CompVis / stable-diffusion

A latent text-to-image diffusion model
https://ommer-lab.com/research/latent-diffusion-models/
Other
67.99k stars 10.13k forks source link

Transparent backgrounds for output instead of black color for sprites generation (Is that possible?) #304

Open toasterhead-master opened 2 years ago

toasterhead-master commented 2 years ago

Hi, it appears that every time I post a .png image with transparent background to img2img it always outputs black color instead of transparent background. I couldn't find anything related to that issue, it seems like nobody is talking about it. Is that even possible? It would really help with creating sprites without the need of manually editing and removing the background and damaging the looks in the process.

CaptDoodle commented 2 years ago

Just encountered the same issue myself cropping and upscaling multiple images to add together. I couldn't see an option within the WebUI I use, but I imagine there would be some prompt that could force the output to keep the transparent background.

tskazinski commented 2 years ago

I would also like to know this? or even if it's possible to choose the transparent color so its something not found on the image and easily turn to transparent afterwards.

Tripsette commented 2 years ago

Came to ask the same thing. Having trouble even figuring out how to just get it to change a flat background color to a different background color not present in the image.

wendten commented 2 years ago

Transparency operate on a 4th pixel color channel, where the 3 others are red green and blue. Stable Diffusion is only trained on 3 channels and therefore have no encoded knowledge on transparency. So with the current 1.4 model that is not possible. Maybe future models will be 4 dimensional or even 5, where the fifth would be a time dimension of animated images like gifs.

CaptDoodle commented 2 years ago

Awesome, good to know it's the capability of the current version and not my novice abilities. Thanks for the response

On Wed, 5 Oct 2022, 07:25 wendten, @.***> wrote:

Transparency operate on a 4th pixel color channel, where the 3 others are red green and blue. Stable Diffusion is only trained on 3 channels and therefore have no encoded knowledge on transparency. So with the current 1.4 model that is not possible. Maybe future models will be 4 dimensional or even 5, where the fifth would be a time dimension of animated images like gifs.

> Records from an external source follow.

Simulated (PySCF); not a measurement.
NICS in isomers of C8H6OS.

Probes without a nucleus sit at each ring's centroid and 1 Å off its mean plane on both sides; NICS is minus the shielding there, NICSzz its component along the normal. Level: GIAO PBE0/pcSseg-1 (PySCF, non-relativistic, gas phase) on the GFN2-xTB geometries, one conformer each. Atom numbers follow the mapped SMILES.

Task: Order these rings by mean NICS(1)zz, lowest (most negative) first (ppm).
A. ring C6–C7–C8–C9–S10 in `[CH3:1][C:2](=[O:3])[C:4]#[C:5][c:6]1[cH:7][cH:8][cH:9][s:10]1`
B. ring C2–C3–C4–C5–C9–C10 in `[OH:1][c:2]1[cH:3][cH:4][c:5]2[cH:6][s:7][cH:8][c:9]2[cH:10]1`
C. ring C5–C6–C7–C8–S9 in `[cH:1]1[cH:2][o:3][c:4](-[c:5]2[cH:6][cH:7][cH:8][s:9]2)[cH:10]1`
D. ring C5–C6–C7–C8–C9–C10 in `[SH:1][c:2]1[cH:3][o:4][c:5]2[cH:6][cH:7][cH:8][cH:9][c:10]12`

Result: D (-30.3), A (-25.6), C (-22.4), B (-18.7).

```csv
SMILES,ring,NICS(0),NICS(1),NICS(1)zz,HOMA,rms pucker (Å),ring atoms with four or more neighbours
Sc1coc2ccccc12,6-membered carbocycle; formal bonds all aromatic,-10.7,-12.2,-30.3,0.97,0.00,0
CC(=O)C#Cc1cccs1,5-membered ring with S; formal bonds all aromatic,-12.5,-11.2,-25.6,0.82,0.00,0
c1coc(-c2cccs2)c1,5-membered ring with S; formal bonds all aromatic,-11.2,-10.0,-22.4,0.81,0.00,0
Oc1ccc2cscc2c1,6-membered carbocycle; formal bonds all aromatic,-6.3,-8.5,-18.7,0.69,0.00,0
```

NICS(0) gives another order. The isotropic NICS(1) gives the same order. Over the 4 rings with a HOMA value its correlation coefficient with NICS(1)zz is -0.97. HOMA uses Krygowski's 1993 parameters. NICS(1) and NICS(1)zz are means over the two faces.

— Reply to this email directly, view it on GitHub https://github.com/CompVis/stable-diffusion/issues/304#issuecomment-1267536368, or unsubscribe https://github.com/notifications/unsubscribe-auth/A27ME3WQ5SKHJAXVIHMJPMLWBSHDXANCNFSM6AAAAAAQRIE4LM . You are receiving this because you are subscribed to this thread.Message ID: @.***>

dk205 commented 1 year ago

I would also like this feature.

i00 commented 1 year ago

Same here ... would be good to create icons for developers with no artistic skill :P

dotRelith commented 1 year ago

the way i found for my pics to have a transparent background is to use a site like https://www.remove.bg (and set a solid white/green background on the prompt)

Nazosan commented 1 year ago

Transparency operate on a 4th pixel color channel, where the 3 others are red green and blue. Stable Diffusion is only trained on 3 channels and therefore have no encoded knowledge on transparency. So with the current 1.4 model that is not possible. Maybe future models will be 4 dimensional or even 5, where the fifth would be a time dimension of animated images like gifs.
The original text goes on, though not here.